Some American Indians students went to schools on their reservations. Others were sent to boarding schools, sometimes hundreds of miles away from their homes. The students were required to speak only English at their new schools instead of their native language. They also had to change their names to ones that sounded “American” and wear the same kind of clothes that American students did. Student Luther Standing Bear observed: “It did not occur to me at the time that I was going away to learn the ways of the white man. My idea was that I was leaving the reservation and going to stay away long enough to do some brave deed, and then come home again alive.”4

Most American Indian students didn’t like the new ways that were forced upon them. It was hard to be away from their parents in a new and strange environment. Punishment could be severe at the schools, and teachers and other people in authority sometimes physically or sexually abused the students.

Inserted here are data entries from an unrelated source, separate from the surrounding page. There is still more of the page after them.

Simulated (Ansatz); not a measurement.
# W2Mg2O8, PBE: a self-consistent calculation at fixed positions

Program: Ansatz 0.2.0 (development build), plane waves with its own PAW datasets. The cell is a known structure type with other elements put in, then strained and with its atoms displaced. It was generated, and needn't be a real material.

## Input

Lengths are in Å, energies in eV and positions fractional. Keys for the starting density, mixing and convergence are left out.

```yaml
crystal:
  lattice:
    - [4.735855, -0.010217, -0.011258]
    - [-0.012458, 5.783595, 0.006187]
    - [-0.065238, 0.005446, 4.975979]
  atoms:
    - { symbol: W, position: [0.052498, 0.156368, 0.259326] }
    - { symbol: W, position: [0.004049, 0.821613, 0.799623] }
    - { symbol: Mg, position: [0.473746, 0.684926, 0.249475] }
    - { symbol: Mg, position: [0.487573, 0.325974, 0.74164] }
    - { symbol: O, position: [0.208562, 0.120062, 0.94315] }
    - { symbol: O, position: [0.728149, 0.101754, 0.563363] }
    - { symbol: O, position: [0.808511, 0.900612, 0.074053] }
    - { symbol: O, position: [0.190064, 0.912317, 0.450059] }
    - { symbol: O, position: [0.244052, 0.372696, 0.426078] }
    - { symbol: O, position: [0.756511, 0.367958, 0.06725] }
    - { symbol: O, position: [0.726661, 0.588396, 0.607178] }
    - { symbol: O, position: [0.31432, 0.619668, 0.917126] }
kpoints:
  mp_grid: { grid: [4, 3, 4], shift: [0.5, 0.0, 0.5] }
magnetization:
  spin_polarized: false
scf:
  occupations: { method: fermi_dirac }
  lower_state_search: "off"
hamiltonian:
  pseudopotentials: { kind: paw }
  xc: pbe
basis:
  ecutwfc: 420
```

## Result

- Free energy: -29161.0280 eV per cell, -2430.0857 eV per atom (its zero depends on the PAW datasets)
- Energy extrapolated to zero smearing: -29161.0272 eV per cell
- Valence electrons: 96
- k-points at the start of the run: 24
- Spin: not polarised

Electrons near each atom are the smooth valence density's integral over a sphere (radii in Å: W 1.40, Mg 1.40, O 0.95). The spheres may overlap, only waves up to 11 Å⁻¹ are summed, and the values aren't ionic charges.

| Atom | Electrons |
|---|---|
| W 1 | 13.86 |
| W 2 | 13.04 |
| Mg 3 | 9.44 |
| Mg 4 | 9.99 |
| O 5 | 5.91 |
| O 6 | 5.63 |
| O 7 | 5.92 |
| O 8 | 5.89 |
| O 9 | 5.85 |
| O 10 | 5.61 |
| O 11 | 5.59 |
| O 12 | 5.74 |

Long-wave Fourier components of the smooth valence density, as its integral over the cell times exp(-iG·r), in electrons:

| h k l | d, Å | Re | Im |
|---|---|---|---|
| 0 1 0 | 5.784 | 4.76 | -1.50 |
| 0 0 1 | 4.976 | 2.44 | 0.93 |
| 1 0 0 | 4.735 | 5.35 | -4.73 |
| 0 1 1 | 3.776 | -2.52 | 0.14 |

Adult Indians were also expected to make changes in how they lived their lives. The government wanted Indians to become more like the settlers, farming the land and attending Christian churches. It didn’t seem to matter what the Indians wanted. In addition to losing the land they had lived on, American Indians were losing their culture and traditional ways too. The West had been settled the way the U.S. government had wanted, but American Indians’ lives were unsettled—and often lost—in the process.


AMERICAN INDIAN SPIRITUALITY

There are many religious beliefs among the various tribes of American Indians. But a common belief shared by most was that American Indians were chosen to exist by their creator. Most American Indians respected other peoples’ religious beliefs. Most also believed that all forms of life depended on each other.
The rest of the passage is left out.